Hundreds of lawyers attack secret trial plans

Plans to extend closed material procedures in court are ‘dangerous and unnecessary’, say many lawyers
Thursday 28 February 2013 by Jonathan Rayner

More than 700 lawyers have signed an open letter calling on the government to drop its ‘dangerous and unnecessary’ plans to extend closed material procedures (CMPs).

The letter, published in today’s Daily Mail, says that the proposals for secret courts set out in the Justice and Security Bill are ‘contrary to the rule of law’ and ‘erode core principles of our civil justice system, including the right to a fair trial… and open justice’.

The letter adds that the procedures will ‘fatally undermine’ the courtroom as a forum in which allegations of wrongdoing can be fairly tested and the government ‘transparently held to account’.

Closed proceedings were designed in response to claims by the security services that other countries will be unwilling to share intelligence with the UK if intelligence might later be disclosed in open court. It is proposed that CMPs will hear cases entirely in private, with no defendants or claimants present.

The latter will not know or be able to challenge the case against them and will be represented by a security-cleared special advocate, not their own lawyer.

CMPs are currently used in a small number of immigration and deportation hearings, but the government wants to extend them across the civil courts in cases believed to involve national security.

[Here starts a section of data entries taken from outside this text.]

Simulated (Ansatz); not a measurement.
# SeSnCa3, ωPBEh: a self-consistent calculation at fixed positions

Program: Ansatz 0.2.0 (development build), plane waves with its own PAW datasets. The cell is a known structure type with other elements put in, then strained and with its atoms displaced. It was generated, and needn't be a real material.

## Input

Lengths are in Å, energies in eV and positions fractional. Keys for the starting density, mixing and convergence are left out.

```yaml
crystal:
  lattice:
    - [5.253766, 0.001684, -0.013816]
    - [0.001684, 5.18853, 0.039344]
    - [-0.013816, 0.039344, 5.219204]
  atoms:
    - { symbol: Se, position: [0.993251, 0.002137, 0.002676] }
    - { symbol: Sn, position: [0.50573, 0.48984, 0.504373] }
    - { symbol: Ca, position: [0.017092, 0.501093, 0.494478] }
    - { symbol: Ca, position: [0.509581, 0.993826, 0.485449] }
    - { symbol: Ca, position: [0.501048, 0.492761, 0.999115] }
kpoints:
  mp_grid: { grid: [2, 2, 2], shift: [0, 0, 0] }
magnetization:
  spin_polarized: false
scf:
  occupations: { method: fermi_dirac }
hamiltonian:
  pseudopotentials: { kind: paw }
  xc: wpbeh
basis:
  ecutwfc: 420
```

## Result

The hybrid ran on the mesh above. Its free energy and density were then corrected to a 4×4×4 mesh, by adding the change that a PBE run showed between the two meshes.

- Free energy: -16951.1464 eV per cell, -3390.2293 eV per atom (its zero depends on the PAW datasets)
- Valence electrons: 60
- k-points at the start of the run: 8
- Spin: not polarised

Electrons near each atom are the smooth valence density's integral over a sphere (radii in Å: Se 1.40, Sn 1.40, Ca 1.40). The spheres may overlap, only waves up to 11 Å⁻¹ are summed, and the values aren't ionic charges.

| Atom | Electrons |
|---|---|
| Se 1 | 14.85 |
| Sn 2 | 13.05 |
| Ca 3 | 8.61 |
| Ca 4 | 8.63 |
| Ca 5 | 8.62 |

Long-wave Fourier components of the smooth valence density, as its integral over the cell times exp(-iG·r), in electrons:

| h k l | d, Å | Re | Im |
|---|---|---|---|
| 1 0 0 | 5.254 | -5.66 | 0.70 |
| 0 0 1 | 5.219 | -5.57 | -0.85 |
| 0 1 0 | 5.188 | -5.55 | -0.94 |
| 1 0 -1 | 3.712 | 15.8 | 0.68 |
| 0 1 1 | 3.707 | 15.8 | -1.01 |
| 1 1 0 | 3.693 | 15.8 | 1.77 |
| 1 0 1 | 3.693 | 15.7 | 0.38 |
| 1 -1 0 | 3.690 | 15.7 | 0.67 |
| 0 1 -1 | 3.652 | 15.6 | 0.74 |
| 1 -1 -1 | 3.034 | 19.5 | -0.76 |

Law Society president Lucy Scott-Moncrieff told the Gazette last month that CMPs undermine an essential principle of justice, which is that all parties are entitled to see and challenge all of the evidence relied upon before the court, and to combat that evidence by calling evidence of their own.

The Society insists that the government has failed to make a national security case for extending CMPs to ordinary civil litigation.

Comments

No smoke without fire

I'm with the government on this one - it really sticks in the craw that people should be paid compensation for alleged injuries allegedly caused by the security services when the defence cannot safely produce evidence to rebut the claim. no doubt some claims will be justified - and I have every confidence in the independence of our judges, and the integrity of the security cleared advocates, to ensure that justice is done.

Old Lag

Good for you, Old Lag, it's time someone came out and made the point that we should trust the government, the judiciary and the advocates.

We know that the wrong people never get prosecuted is false; that it is a lie to suggest that evidence which should be disclosed to the defence is sometimes suppressed and that no senior judge ever said that rather than see the British justice system impugned he would prefer it if a few innocents remained in prison, or words to that effect.

So go for it, get out there and support what many silly billies fear might be a thin wedge end.

Correction

Good for you, Old Lag, it's time someone came out and made the point that we should trust the government, the judiciary and the advocates.

We know that the wrong people never get prosecuted; that it is a lie to suggest that evidence which should be disclosed to the defence is sometimes suppressed and that no senior judge ever said that rather than see the British justice system impugned he would prefer it if a few innocents remained in prison, or words to that effect.

So go for it, get out there and support what many silly billies fear might be a thin wedge end

Secret Injustice

Secret trials are not justice, but oppression. If the prosecution - except in the most exceptional of circumstances - cannot produce the evidence in open court, then that evidence is at best suspect and, for all we know, fabricated.

Such legislation removes government and its organs even further from public scrutiny and must NOT be permitted. Would Ian Tomlinson's killer have been brought to trial, I doubt it. Would the circumstances of Christoper Alder's death have been publicised? Doubtful. Would we be on the verge of the truth of the Hillsborough disaster? Most certainly we would not.

secret trials

how strange these lawyers, the govt must be laughing.

do they not know about bench memorandum /memoranda - used more and more now in the RCJ and outside.

a secret judgement used in civil proceedings whcih is not disclosed in civil proceedings but is in criminal proceedings hardly open justice. approved by the law society as the practice first got ventilated in Parker v Law Society and the barrister for the Law Society [later head of the bar] argued that it was fine and dandy.

as usual the govt just following and codifying current practice in the excecutive and the courts.

we are heading towards a democratic soviet union style country but imagine the outcry if this was the practice in some right wing dictatorship.